A start-up in the Ukraine has developed the concept for modular breakwaters that harness wave power for electricity generation and desalination. The system is being readied for sea trials in September.
Inventors Michael Lytovchenko and his son Michael say that islands and coastal areas can face acute challenges implementing clean fuel strategies, because wind and solar power plants are costly to consumers and require a large amount of space. They aim to offer their solution as an alternative even to other wave-power devices.
“Somehow people have decided that a device for converting wave power will swing on the waves,” says Lytovchenko. In contrast, this system converts wave energy into rotational work immediately, a design Lytovchenko says is more efficient, because there is no loss of energy overcoming alternating loads.

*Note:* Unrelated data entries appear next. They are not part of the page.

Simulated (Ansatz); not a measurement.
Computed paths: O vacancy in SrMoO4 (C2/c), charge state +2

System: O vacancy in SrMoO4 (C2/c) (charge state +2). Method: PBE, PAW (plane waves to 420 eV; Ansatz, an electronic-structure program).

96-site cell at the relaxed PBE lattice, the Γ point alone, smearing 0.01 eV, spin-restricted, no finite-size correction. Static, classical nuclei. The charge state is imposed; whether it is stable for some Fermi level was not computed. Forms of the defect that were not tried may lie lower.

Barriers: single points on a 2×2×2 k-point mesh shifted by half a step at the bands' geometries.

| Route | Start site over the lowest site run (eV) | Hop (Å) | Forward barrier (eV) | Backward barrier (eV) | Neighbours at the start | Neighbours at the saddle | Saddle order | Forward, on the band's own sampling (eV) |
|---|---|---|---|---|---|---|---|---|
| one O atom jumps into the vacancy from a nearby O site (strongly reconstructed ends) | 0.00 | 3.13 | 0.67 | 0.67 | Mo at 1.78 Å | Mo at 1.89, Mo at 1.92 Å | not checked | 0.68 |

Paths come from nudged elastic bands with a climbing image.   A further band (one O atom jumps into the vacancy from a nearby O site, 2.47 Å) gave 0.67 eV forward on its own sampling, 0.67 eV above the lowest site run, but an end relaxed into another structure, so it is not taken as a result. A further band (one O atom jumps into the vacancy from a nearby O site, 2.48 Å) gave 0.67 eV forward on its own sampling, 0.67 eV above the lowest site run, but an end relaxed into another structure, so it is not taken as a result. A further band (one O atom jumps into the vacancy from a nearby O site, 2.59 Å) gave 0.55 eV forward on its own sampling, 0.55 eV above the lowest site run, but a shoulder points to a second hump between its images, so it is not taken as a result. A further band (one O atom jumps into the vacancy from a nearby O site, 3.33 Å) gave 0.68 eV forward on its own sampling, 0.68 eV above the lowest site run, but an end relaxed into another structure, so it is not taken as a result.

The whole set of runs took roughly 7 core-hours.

Prototypes tested in the Azov Sea have proven to be highly efficient, easy to install and maintain and able to survive heavy seas. Additionally, the inventors claim that the system protects coastlines from wave erosion and is aesthetically pleasing. Therefore, it does not harm tourism.
The system involves groups of modules that are fixed between two anchored buoys. Inside one of the buoys is a high-pressure pump and mechanical filter. The filtered seawater, pressured to about 30-40 atmospheres, is moved to the coast via a pipeline where it is available for use.
About 10 percent of the water can be desalinated via a reverse osmosis membrane. It is then sent to the storage tank. The rest of the seawater is sent into a reservoir for pressure equalization and use by a hydro turbine to generate electricity. The resulting electricity can be sold to the grid, or batteries can be recharged and used for local consumption.
The system to be tested next month will have an installed capacity of 5kW. Following that, Lytovchenko says they are ready for serial production.